After a long hiatus during which I have been engaged in various endeavors, I have decided to turn my attention back to Stroke Happens: A Caretaker’s Memoir, which chronicles the story of my husband’s stroke and my transformation into his caretaker. I am preparing the final draft to publish on Amazon within the next month, after recently realizing that I still want to share our story.

I took a long break from Stroke Happens after I finished the last draft and started trying to find a publisher. I queried at least 30; each time, I got a form rejection letter or no response. Finally, some nice editor actually took the time to write and tell me that, in all likelihood, no one would look at it unless I had a literary agent. I wondered, then, “Why do these publishers have submission guidelines on their websites if they weren’t even going to look at submissions?” (I still don’t have an answer.)

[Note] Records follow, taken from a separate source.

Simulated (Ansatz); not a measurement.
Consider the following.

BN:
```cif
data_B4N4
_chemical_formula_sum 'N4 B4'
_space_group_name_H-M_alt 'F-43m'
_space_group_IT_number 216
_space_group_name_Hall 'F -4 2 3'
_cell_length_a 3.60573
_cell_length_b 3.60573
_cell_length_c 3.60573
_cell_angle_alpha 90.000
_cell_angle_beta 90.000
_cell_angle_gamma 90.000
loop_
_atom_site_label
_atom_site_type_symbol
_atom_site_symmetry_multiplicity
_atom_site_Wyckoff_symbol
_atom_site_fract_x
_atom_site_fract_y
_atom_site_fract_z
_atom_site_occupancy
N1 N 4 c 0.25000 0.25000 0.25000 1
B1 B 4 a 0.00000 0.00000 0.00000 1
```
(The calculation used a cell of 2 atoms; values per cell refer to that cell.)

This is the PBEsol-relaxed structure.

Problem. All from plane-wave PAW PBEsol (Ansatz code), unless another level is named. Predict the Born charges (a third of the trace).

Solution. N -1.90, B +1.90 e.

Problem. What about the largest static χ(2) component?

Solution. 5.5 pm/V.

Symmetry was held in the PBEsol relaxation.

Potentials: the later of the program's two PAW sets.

I had grown so frustrated by that time that I put down Stroke Happens and began exploring other creative (and money-making) avenues. I have been growing my dog-training business; writing a series of articles for South Carolina Wildlife Federation; working as a part-time writer for Clemson University; and, of course, continuing to care for my husband.

Although I have always had reservations about self-publishing, I realized I have nothing to prove, having already had a book published: The Chattooga River: A Natural and Cultural History (The History Press 2013, which can be purchased on Amazon). I started revising, yet again, and plan to have it up by November 22.

Stroke Happens will describe the journey of my husband and myself after he suffered a massive stroke in 2007, at the age of 56, and how we coped with the challenges that followed. I hope anyone who reads this blog, especially if you have been affected by stroke, will read it. It is a story of hope, recovery, acceptance, love, friendship, and much more.

Until then, I will be posting on this blog whenever time permits. Stay tuned for further developments! And thank you for reading.

Stroke Happens?

6 Feb

 

I’ve just completed what I hope is the final draft of my manuscript of Stroke Happens: A Caretaker’s Story, which differs greatly from the first attempt. A former professor has looked at it and thinks it’s ready for a publisher and/or literary agent. I’ve submitted it, in this and a former version, to dozens of publishers and either received rejections or no answer. I’ve registered for a writer’s conference in Atlanta, where I will have 15 minutes with a publisher, who will look at the first few chapters; and an agent, who will read my proposal. I’ve blogging again and I plan to create a Facebook page to publicize it. Still, I have more to do! I need to write articles and give presentations and/or interviews, all a part of building a platform. I didn’t know it was going to be this much work, or I might not have started. But that’s not true. When I began writing Stroke Happens, the words gushed out of me; I had no choice. I started writing and didn’t stop for three months. Every day, I sat feverishly in front of the computer and tip-tapped away at the keys until I had about 30,000 words. Then no publisher wanted it, so I filed it away.

Three years later, and a move back to Pendleton, I get an offer to write a different book. I wasn’t as intimidated as I might have been, since I already had written 30,000 words and knew about how long it would take and that I could do it. So now I have a book, The Chattooga River: A Natural and Cultural History. I thought it might impress someone in the publishing world. No.

I never thought I’d say this, but I hope Stroke Happens.